The other day my house will filled with screaming, kicking, hitting and crying. A tantrum was in full swing and it was not pretty.
The kids weren't terribly happy either.
But I was just copying them. I thought babies cried a lot, but I can assure you that my 2-year-old and my 3-year-old turn on the water works that cause Biblical-proportion floods and I don't have as clue as to what to do about it.
Do I let them cry? Do I make them stop? Do I follow the theory of "if you can't beat them, join them" and pitch my own fit (because I sure so want to sometimes)?
Some "experts" (who are nameless because they know it's just false hope) say to tell your preschooler that you understand their frustration and that saying this will cause the child to pause and think, "Gee, Mom, you mean you understand that I'm crying because I want to eat the play-doh instead of playing with it? Wow, I feel much better now."
Sure. If you've never given this approach a try, let me tell you how it goes.
Mom: Sweetie, I understand that you're frustrated and angry.
Mom: Sweetie, sweetie, calm down. I want you to hear me...
Mom: Sweetheart, please--
Mom: Look, just stop for a second so I can tell you this!
Mom: Oh forget it...just tell me when you're done crying.
See, that's how that goes. Kid doesn't hear a word, Mom is wasting her breath.
My latest tactic with the 3-year-old is that if she is going to cry unnecessarily (over something silly) she must go to her room because I don't want to hear it. The 2-year-old isn't quite able to comprehend this and is an escape artist anyway, so I just try to talk him down.
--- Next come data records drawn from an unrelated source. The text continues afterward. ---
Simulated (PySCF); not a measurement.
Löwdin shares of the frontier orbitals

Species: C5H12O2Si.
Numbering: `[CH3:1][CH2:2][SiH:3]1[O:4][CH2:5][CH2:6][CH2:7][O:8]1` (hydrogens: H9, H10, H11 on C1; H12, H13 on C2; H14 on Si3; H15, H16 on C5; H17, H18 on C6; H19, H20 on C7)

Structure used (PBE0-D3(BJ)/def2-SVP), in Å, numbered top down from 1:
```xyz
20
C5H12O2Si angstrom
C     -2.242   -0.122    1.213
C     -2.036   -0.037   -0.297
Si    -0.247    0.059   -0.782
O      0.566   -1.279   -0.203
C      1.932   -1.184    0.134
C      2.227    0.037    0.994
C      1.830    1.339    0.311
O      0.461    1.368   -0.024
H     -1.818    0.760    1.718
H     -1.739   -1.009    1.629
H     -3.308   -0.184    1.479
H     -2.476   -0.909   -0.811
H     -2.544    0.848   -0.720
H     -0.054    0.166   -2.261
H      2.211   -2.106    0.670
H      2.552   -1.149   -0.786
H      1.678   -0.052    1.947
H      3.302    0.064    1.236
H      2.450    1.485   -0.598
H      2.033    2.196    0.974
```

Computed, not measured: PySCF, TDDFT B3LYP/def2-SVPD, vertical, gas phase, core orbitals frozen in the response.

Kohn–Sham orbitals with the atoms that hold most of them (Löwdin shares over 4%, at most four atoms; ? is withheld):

If one of my children has a necessary reason to cry, I'm there. Arms outstretched, my own tears ready to join them - I'm there. I hate it when my children have a reason to cry. As much as I can't stand the tantrum crying, I never want them to have a reason for tears.
I wonder if there will ever be a time in a child's life that's tear free. Because by the time they outgrow the tantrums, they'll be school bullies, then broken hearts, then broken dreams. I know I still go to my mom crying on occasion.
I guess it's just a mother's job to wipe away the tears, regardless of the reason, whether her child is 3 or 30. I love my job.